PROVIDENCE — Rhode Island needs a new design for its license plate as it prepares to phase out the iconic “Wave” design.
Nine hundred people have some ideas.
“We are pleased with the number and quality of the designs submitted to the license plate contest, ranging from professional schematics to children’s hand drawings,” Paul Grimaldi, a spokesman for the Department of Revenue, said in an email. “It’s obvious that Rhode Islanders took this opportunity to heart and we will treat all the designs with the same seriousness during our review. It will take some time for us to complete the review.”
Those 900 would-be license plate designers submitted 940 designs by the Jan. 7 submission deadline; some people could not limit themselves to just one. The Boston Globe, naturally, has filed a records request for all 940, but given the high volume the Division of Motor Vehicles, which falls under the Department of Revenue, is still working on it.
Finalists from those 940 will be selected by a panel of DMV staff, and then Rhode Islanders will vote online to pick their favorite.
Submitters included Karyn Jimenez-Elliott, a professional graphic designer who went with a minimalist version of the Newport Pell Bridge at sunset, as well as an anchor in the top left corner. In the top right corner, she put a lesser-known icon of Rhode Island: the striped bass.
“There’s a unique love for striped bass among anglers in Rhode Island,” Jimenez-Elliott told the Globe. “And there’s just something about driving over the Pell Bridge, and that sunset. We have such beautiful sunsets here.”
Sometimes graphic design means creating something for a small, focused target audience, and also getting paid money for it. The DMV license plate design is neither of those things: The winner’s reward will be $0, plus the appreciation of hundreds of thousands of Rhode Islanders on the highways and byways, and the bridges, of the state.
“To have something that’s designed for everyone out there, just everyone in Rhode Island — that’s really awesome,” Jimenez-Elliott said.
Deanna Agresti was responsible for several of the license plate designs. A Cranston resident who went to Rhode Island School of Design and teaches art at East Greenwich High School, Agresti submitted a few slightly-tweaked versions of her own design, inspired by the state flag. A couple of her students also submitted them as optional assignments. And she helped her daughters, 6-year-old Lucy and 8-year-old Annie, with their designs.
As soon as Lucy and Annie heard about the design contest, they set to work on drawings all by themselves. Because they can draw but don’t know how to use Adobe Illustrator, Deanna brought them into digital form.

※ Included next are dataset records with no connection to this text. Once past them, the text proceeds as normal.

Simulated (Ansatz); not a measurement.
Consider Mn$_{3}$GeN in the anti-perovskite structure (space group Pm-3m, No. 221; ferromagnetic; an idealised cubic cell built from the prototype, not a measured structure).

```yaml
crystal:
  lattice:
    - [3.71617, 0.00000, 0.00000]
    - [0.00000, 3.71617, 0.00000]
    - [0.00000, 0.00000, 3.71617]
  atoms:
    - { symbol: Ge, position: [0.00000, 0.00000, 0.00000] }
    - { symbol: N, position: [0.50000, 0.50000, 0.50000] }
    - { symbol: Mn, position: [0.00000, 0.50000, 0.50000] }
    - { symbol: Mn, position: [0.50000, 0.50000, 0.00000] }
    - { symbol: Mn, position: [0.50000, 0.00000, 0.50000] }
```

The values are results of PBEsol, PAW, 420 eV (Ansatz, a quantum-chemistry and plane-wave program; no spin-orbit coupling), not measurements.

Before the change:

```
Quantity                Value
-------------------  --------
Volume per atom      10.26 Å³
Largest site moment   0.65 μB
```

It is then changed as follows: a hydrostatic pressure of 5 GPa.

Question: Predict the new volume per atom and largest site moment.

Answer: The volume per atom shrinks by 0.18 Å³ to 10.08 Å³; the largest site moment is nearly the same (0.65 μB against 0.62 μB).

“No, move it this way, change this color,” they’d tell her as she worked to carry out their vision.
Lucy, for instance, drew an anchor. But, she specified, it was actually underwater, and it had a chain attached to it, and it had a bit of a tilt. It gave it a sense of movement through water. The fish swimming alongside were also Lucy’s idea. Annie, meanwhile, went with a lighthouse featuring a sunset.
“When I looked at their sketches, I was like, ‘I never would have thought of this,’” Agresti said. “They love making art.”